Chatham Rate Cap Calculator
Estimate your interest rate cap cost, maximum monthly payment, and floating rate loan scenarios with SOFR-based calculations.
What is an Interest Rate Cap?
An interest rate cap is a financial derivative that protects borrowers with floating rate loans from rising interest rates. The borrower pays an upfront premium to a cap provider (like Chatham Financial or a bank), and in return, if the floating index rate rises above the strike rate, the cap seller compensates the borrower for the difference.
How a Rate Cap Works
Cap payment = (Index Rate − Strike Rate) × Notional × Period
Example: $5M loan, strike 7%, index rises to 8%
Cap pays: (8% − 7%) × $5,000,000 ÷ 12 = $4,167/month
Key Components
- Notional Amount — the loan balance the cap is written against.

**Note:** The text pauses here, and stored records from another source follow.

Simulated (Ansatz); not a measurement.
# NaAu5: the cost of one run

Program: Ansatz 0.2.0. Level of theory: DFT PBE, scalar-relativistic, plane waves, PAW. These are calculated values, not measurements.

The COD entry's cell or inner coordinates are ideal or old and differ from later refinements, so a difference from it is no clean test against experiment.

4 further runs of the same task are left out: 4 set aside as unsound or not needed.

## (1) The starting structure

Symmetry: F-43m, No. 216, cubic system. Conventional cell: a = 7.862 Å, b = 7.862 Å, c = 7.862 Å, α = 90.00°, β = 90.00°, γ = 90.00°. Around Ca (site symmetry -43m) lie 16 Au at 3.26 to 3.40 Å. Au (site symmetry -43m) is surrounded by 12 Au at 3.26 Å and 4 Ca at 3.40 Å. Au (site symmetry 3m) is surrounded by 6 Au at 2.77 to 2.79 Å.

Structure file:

- Strike Rate — the index rate above which the cap pays. Lenders often require 2%–3% above the current index.
- Index — the floating benchmark (SOFR replaced LIBOR in 2023 for most US loans).
- Credit Spread — your lender's margin added to the index (your all-in rate = Index + Spread).
- Cap Term — how long the protection lasts (must match or exceed the loan term or interest-only period).
- Premium — the upfront cost paid to purchase the cap.
What is Chatham Financial?
Chatham Financial is one of the largest independent financial risk management advisory firms in the US. They specialize in interest rate hedging, cap and swap transactions for commercial real estate borrowers, and are widely used by real estate private equity firms, developers, and lenders. Their rate cap calculator and advisory services help borrowers understand and purchase appropriate rate protection.
SOFR Rate Cap vs LIBOR
Since June 2023, SOFR (Secured Overnight Financing Rate) has replaced LIBOR as the dominant floating rate benchmark for US commercial loans. SOFR is published daily by the Federal Reserve Bank of New York and is considered more robust and less susceptible to manipulation than LIBOR.
| Rate Cap Term | Typical Premium Range | Best For |
|---|---|---|
| 1 Year | 0.5% – 2.0% of notional | Short bridge loans |
| 2 Years | 1.0% – 3.5% of notional | Value-add CRE loans |
| 3 Years | 1.5% – 5.0% of notional | Construction loans |
| 5 Years | 2.0% – 7.0% of notional | Long-term floating |
Factors That Drive Cap Premium Cost
- In-the-money-ness — how far the strike is above the current index (lower strike = more expensive).
- Rate volatility — higher expected volatility increases cap premiums.
- Loan term — longer caps cost more due to greater uncertainty.
- Notional amount — premiums scale proportionally with loan size.
- Forward curve — market expectations of future rates significantly affect pricing.
When Do Lenders Require Rate Caps?
Most commercial real estate lenders require rate caps on floating rate loans, especially bridge loans and construction loans. The cap protects both the borrower and the lender by ensuring debt service coverage ratios remain adequate even if rates rise significantly.